Through over 500 documents including photographs, films, paintings and drawings, Paris’ Centre Pompidou is currently offering its visitors a retrospective of French master photographer Henri Cartier-Bresson‘s impressive and celebrated oeuvre, the first to be exhibited in Europe after his death, occurred on 3 August 2004. This unmissable show opened last 12 February, and will run through 9 June—all details can be found here.

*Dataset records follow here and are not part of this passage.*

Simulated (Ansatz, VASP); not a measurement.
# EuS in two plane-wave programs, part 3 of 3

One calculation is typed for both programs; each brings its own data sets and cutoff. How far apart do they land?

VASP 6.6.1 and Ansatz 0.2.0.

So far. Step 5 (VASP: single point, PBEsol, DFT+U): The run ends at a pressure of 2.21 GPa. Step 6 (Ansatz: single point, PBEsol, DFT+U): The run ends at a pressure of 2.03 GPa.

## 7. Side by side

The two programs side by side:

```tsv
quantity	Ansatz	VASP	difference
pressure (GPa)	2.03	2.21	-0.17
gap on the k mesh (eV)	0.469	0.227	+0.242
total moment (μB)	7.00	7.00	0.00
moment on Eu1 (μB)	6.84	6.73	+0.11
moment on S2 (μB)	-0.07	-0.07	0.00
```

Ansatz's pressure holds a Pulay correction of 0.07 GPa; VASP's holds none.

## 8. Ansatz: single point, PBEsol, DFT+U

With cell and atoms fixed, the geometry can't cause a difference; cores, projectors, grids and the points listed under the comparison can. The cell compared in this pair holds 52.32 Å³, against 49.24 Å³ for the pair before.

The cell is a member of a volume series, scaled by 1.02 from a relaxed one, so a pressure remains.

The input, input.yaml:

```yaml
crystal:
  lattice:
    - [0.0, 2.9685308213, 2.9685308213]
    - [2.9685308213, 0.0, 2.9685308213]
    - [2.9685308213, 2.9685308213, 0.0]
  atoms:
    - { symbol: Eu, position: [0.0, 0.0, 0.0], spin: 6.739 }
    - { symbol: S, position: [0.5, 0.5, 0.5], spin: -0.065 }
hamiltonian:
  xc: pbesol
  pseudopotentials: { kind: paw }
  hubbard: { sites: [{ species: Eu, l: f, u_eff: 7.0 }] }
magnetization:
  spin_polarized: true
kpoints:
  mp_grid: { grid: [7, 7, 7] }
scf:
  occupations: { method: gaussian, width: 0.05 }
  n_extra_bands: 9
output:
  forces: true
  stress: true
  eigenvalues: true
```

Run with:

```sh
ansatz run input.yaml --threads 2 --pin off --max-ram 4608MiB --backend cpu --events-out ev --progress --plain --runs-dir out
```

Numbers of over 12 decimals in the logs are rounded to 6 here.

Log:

The Decisive Moment is the title of the English edition of Cartier-Bresson’s photobook originally titled Images à la Sauvette (Images On the Run), published in France in 1952. The book’s preface opens with a quote by Cardinal de Retz: “There is nothing in this world that does not have a decisive moment.” In the text, Henri Cartier-Bresson describes his conception of photography briefly, but touching all its key aspects (color, technique, composition, sequence, etc.). Today, we present an excerpt from the chapter in The Decisive Moment‘s preface regarding composition, which more than any other part of the text deals with Cartier-Bresson’s sometimes misinterpreted and misquoted idea of decisive moment.

© Henri Cartier-Bresson
Martine Franck, Paris, France, 1967, Collection Eric et Louise Franck, Londres © Henri Cartier-Bresson / Magnum Photos, courtesy Fondation Henri Cartier-Bresson

If a photograph is to communicate its subject in all its intensity, the relationship of forms must be rigorously established. Photography implies the recognition of a rhythm in the world of real things. What the eye does is to find and focus on the particular subject within the mass of reality; what the camera does is simply to register upon film the decision made by the eye.

We look and perceive a photograph as we do a painting, in its entirety and all in one glance. In a photograph, composition is the result of a simultaneous coalition, the organic coordination of elements seen by the eye. One does not add composition as though it were an afterthought superimposed on the basic subject material, since it is impossible to separate content from form. Composition must have its own inevitability about it.

In photography there is a new kind of plasticity, the product of instantaneous lines made by movements of the subject. We work in unison with movement as though it were a presentiment on the way in which life itself unfolds. But inside movement there is one moment at which the elements in motion are in balance.

Photography must seize upon this moment and hold immobile the equilibrium of it.

© Henri Cartier-Bresson
Derrière la gare Saint-Lazare, Paris, France, 1932, Bibliothèque nationale de France, Paris © Henri Cartier-Bresson / Magnum Photos, courtesy Fondation Henri Cartier-Bresson

The photographer’s eye is perpetually evaluating. A photographer can bring coincidence of line simply by moving his head a fraction of a millimeter. He can modify perspectives by a slight bending of the knees. By placing the camera closer to or farther from the subject, he draws a detail – and it can be subordinated, or it can be tyrannized by it. But he composes a picture in very nearly the same amount of time it takes to click the shutter, at the speed of a reflex action.

Sometimes it happens that you stall, delay, wait for something to happen. Sometimes you have the feeling that here are all the makings of a picture – except for just one thing that seems to be missing. But what one thing? Perhaps someone suddenly walks into your range of view. You follow his progress through the viewfinder. You wait and wait, and then finally you press the button – and you depart with the feeling (though you don’t know why) that you’ve really got something. Later, to substantiate this, you can take a print of this picture, trace it on the geometric figures which come up under analysis, and you’ll observe that, if the shutter was released at the decisive moment, you have instinctively fixed a geometric pattern without which the photograph would have been both formless and lifeless.

Finally, here is another excerpt, found elsewhere in the preface, which most succinctly summarizes Cartier-Bresson’s idea of decisive moment:

To me, photography is the simultaneous recognition, in a fraction of a second, of the significance of an event as well as of a precise organization of forms which give that event its proper expression.